The Meissners brought their message to Chattanooga on Sunday, along with a number of vendors and speakers. More than 2,000 people gathered in the Chattanooga Convention Center to listen to lectures and presentations, talk with the Meissners and see what the vendors had to offer.
Their visions of emergency ranged from natural events to terror attacks. The keynote speaker, retired U.S. Rep. Roscoe Bartlett, R-Md., said after his talk that unleashing an electromagnetic pulse to wipe out everything electronic "would end life as we know it."
Craig Meissner, Nick's father, said 80 percent of the nation's population lives in about 200 cities.
In a disaster, they would be helpless, he said. "Our basic goal is to encourage people to move out of the city into the country," he said.
He urges people to develop their own independent water, food and heat supplies, and that they make these sustainable.
"If this emergency goes longer than your supplies last, but you grow a garden, you'll be a lot better off," he said.
Bonnie Mattheus, representing her Collegedale-based nutritional supplement company Bon Herbals, said preparedness has always been very important in her life. "I grew up in the Cuban missile crisis in D.C.," she said. "Everybody was getting ready for the worst. It doesn't hurt to stay prepared permanently. Maybe it's not a missile, but maybe it's a tornado or something."

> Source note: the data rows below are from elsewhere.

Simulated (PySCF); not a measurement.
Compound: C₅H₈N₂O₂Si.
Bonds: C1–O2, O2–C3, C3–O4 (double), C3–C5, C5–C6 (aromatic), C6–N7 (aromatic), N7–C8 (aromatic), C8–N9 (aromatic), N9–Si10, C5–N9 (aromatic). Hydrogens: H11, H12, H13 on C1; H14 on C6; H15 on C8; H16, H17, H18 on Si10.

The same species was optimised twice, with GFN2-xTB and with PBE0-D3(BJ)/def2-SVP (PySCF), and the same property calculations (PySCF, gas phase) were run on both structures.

But for some, preparedness is about more than just security. It's a lifestyle.
"We believe that there's great value in an agrarian lifestyle," said Bob Gregory, owner of Berea Gardens in Minnora, W.Va. "We've drifted away from a connection to the land."
Along with his farm, Gregory operates a training center to teach people how to grow their own food and even how to market it to the community. He said the center was created to help families who are tired of urban existence and wanted a more self-sufficient lifestyle.
"We're trying to help prepare people with the skills that they need," he said.
Tom and Gina Lapan, from Landrum, S.C., are working toward an independent lifestyle. They produce about 50 percent of all their food. "We just want to be self-sufficient," said Gina Lapan. "We want to become less reliant and learn to grow our own vegetables and be more healthy."
She said she and her husband had met the Meissner family at a lecture and came to the expo to learn more about sustainable preparedness.
Craig Meissner said it's not just about independence, though. It's about charity.
"Our goal is to be in a position where we can help others. How can you help others with a bowl of soup if you're in the soup line yourself?"